Trailer (English subtitles)

Last Quarter (下弦の月 ラスト・クォーター, Ken Nikai, 2004)

Last Quarter posterTo begin on a cynical note, Last Quarter (下弦の月 ラスト・クォーター, Kagen no tsuki Last Quarter) is a film with a wide variety of marketing hooks. The first being that it’s an adaptation of a much loved short manga series by the well respected mangaka Ai Yazawa (Paradise Kiss) so it has its shoujo pedigree firmly in place. Secondly, pop star HYDE of L’Arc-en-Ciel is central to the production as he both stars in the movie as the ghostly love interest/deathly spirit and repeatedly sings his own songs throughout the film including over the end credits. Thirdly, it also stars actress Chiaki Kuriyama well known to overseas audiences thanks to Kill Bill and Battle Royale. You’d think with all these high quality ingredients first time director Ken Nikai would be able to cook up quite a feast though he does somewhat over egg the pudding.

After a brief dream sequence, the action kicks off at the 19th birthday party of British rock obsessed Mizuki (Chiaki Kuriyama) which takes place in a Mod inspired bar. Unfortunately, her best friend gets very drunk indeed and takes this opportunity to show Mizuki a photo of herself and Mizuki’s boyfriend in a compromising position. Mizuki throws a shoe at the no good philanderer and walks out on her own party ending up at a mysterious Western style mansion occupied by a sad man playing a guitar. She hits it off with “Adam” and decides to jack in her unhappy family life with her father and step-mother to leave for England with him. Sadly, she gets hit by a car on her way home only to wake up trapped inside the house and having lost all memory of who she formerly was. Soon enough, another girl, Hotaru (Tomoka Kurokawa), turns up and, assuming she’s a ghost, decides to help her “cross over” , but it’s all a little more complicated than Hotaru and her team had bargained for.

Last Quarter takes on an oddly imbalanced feel as it veers into star vehicle territory putting HYDE and his title song centerstage at the expense of Mizuki who ought to be the protagonist of the story. Understandably, as she’s fallen under the curse of the house, Mizuki is a mostly passive force throughout the film, entirely reliant on the efforts of the gang of three who are trying to help her by figuring out what’s really going on. The mystery element itself is quite an intriguing one but is often frustrated by the importance placed on the supernatural romance. Stretching plausibility to the limit, the events in question span 30 years and two continents to spin a yarn of pure love enduring beyond the grave. Pure love and grudge movies aren’t usually allowed to mix and they don’t quite here although Last Quarter certainly has elements of both.
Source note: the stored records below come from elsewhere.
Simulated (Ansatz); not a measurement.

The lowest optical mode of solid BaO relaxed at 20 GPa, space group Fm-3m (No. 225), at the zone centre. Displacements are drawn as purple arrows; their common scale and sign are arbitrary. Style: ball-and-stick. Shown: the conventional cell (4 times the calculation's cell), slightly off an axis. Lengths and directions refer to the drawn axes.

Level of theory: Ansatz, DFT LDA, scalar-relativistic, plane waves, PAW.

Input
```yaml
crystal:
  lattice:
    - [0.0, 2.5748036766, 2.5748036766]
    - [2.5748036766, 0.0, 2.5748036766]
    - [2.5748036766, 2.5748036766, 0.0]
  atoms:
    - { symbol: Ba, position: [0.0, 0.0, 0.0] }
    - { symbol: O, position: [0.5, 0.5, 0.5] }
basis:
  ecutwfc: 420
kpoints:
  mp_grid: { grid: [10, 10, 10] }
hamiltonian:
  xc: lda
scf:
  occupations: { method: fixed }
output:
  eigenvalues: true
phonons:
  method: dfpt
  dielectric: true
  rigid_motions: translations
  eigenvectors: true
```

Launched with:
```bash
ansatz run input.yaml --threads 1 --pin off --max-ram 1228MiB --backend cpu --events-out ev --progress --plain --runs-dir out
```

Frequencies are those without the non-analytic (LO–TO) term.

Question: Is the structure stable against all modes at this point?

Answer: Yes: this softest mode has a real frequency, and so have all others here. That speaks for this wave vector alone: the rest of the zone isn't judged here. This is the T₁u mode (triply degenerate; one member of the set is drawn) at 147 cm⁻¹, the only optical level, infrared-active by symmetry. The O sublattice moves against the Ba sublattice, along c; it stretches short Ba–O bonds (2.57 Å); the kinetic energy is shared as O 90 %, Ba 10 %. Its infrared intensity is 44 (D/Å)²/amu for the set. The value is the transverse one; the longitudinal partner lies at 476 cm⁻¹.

Last Quarter’s biggest failing is in its production values which are generally on the low side. Nikai aims for an urban gothic aesthetic and achieves something close to sense of European decadence but opts to avoid the darkness inherent in the genre for a fairytale atmosphere. The effects are very highly stylised and old fashioned but Last Quarter doesn’t even attempt to make that work in its favour so much as offering it at face value.

In essence, Last Quarter often feels like an overblown music video for its rock star actor even if he actually has a relatively small role. Director Nikai has often worked with the band before and (apparently) there is a degree of recurring symbolism here that long time fans will instantly pick up on but will leave the casual viewer a little confused. Very firmly aimed at a younger teen female audience, Last Quarter will play best to fans of non-threatening supernatural romance but even then they’d be best advised to avoid thinking any of this through and simply enjoy the ghostly shenanigans for the ridiculous rag tag narrative they are. An interesting mix of ‘60s mod rocker cool with its parkas and vespas, and full on gothic with byronic heroes sitting in decaying mansions in the middle of creepy forests singing about their broken hearts, Last Quarter is incoherent to say the least but fans of its rockstar leading man will likely find their perseverance rewarded.


Last Quarter is available with English subtitles on R1 DVD in the US courtesy of Geneon.